Forty-two artifacts that had been lent to the Guimet Museum in Paris by the government of Bangladesh despite public opposition have been returned. Scholars in Bangladesh were concerned that the ancient objects would never come home.

Six Elamite bas-reliefs in Iran’s Khuzestan Province have been damaged by the iron covers installed to protect them from rain.  

Rasho Rashev, director of the National Archaeological Institute of the Bulgarian Academy of Sciences, was one of eight people killed in a fire on the Sofia-Kardam train line. Rumors in his home town of Shumen suggest that Rashev was assassinated by looters.  

The Honouliuli internment camp site held 300 Hawaii residents in 1943. Archaeologists and concerned citizens want to list the camp on the National Historic Register. If you watch the video version of the story, you’ll see artifacts from the camp.   This article on the camp features interviews with people who were imprisoned there. “Not so nostalgic. No buildings and only bushes. The place was an Army camp, right now all bushes,” said Harry Urata, now 89 years old.   

In New Hampshire, realtors could be required to tell potential buyers if any Native American artifacts have ever been found on a piece of property, and that if any artifacts do turn up in future digging, a state archaeologist must examine the site.  

This report from Iraq says that 213 Iraqi archaeological sites have been looted since 2003.  

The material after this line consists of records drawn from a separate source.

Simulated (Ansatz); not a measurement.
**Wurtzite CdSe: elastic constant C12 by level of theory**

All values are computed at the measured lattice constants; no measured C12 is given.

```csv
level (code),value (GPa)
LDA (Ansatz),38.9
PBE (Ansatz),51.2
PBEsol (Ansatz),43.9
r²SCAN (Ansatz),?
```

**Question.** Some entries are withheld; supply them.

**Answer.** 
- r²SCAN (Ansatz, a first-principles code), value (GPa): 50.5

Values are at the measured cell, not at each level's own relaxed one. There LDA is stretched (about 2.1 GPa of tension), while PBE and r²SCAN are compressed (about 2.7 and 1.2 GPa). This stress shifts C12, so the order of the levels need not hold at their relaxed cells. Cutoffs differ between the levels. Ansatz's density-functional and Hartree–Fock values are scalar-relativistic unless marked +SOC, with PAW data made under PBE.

Greek Culture Minister Michalis Liapis says that Ancient Olympia is ready for the torch-lighting ceremony that will kick off the Beijing Games later this month. The area around Olympia was heavily damaged during forest fires last summer.  

Here’s another article on the new bust of Johann Sebastian Bach made with computer modeling techniques and a copper replica of Bach’s skull made in 1894. An earlier version of this story implied that Bach’s actual skull was used.  

An entry fee will once again be charged at the Roman Forum, beginning March 10.  

The body of Padre Pio, a Capuchin friar who died in 1968, was exhumed by the Catholic Church for display later this year.